AMI hears from Dirk Noy, Partner and Director of Applied Science and Engineering at WSDG, about the company’s Acoustic Simulation Lab in Basel, Switzerland…
How did the lab first come to fruition?
The room was opened in September 2018 and we invited some people over for a ceremonial launch event. We worked on it with a team here locally and it took around two to three months of construction to build.
It’s kind of a modular approach – the room was already existing so we just had to put some furniture in there along with some acoustic treatment for absorption and diffusion on the walls and ceiling. When we moved here about 18 months ago the room was left empty for a long time. It’s in the basement which is tough to use for anything else, so it got to a point where we finally decided to make use of the space.

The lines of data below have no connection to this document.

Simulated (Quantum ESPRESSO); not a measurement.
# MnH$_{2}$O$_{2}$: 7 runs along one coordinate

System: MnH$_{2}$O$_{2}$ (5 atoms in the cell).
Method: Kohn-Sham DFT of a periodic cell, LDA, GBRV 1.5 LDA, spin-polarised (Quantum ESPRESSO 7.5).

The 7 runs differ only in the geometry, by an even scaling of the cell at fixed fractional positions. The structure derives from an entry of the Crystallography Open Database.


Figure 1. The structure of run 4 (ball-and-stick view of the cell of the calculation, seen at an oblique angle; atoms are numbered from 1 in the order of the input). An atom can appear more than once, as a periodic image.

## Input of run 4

How does the testing process work?
When running acoustic simulations, you have a dry signal like speech or piano recorded in an anechoic environment, and if you listen to it, it sounds completely anechoic with no reverb on it. This is usually used as a base file where the simulation program will add the reverberation signals as they occur per the calcs, and you create a stereo wav file that you normally listen to on headphones, although this doesn’t always work perfectly – I mean who wears headphones in a concert hall?
What really opened our eyes was when we started to play around with VR goggles. Users are placed in a virtual 3D space and as they turn their heads with headphones on, they will hear no change in the audio effect regardless of where they are looking in the space, as the headphones are basically glued to their ears. However, if you get rid of the headphones and install a number of loudspeakers, you can move your head to the right side and actually hear the reflections off the right side wall (reproduced by the loudspeaker that sits in that area). We then started testing the simulation software itself because we needed to make sure that our simulation program can actually generate the multidimensional files.
With the lab, we’ve tried to be simple but still comprehensive enough so that our hearing understands it as a three-dimensional sound field. I think at the moment, 9.1 is actually a good compromise in terms of representing reality – which is totally complex and has hundreds of thousands of sources – as best we can, while still being manageable in a project environment.
Because we are an international firm, we now have testing labs in New York and Berlin, which provide our global clients with these same options. The Swiss lab however was the catalyst for the original idea, and the room itself really does sound amazing.
I guess the main purpose is that it’s an application based setup that facilitates dialogue between acoustical experts and clients, audio architects and users of the space. The real value is that users can compare different degrees of acoustical treatment etc. – it makes it possible to base an educated decision on an issue that will make a meaningful improvement to the client’s environment and workflow. Apart from its role as an acoustic simulation lab, it’s a decision facilitator and dialogue enhancer!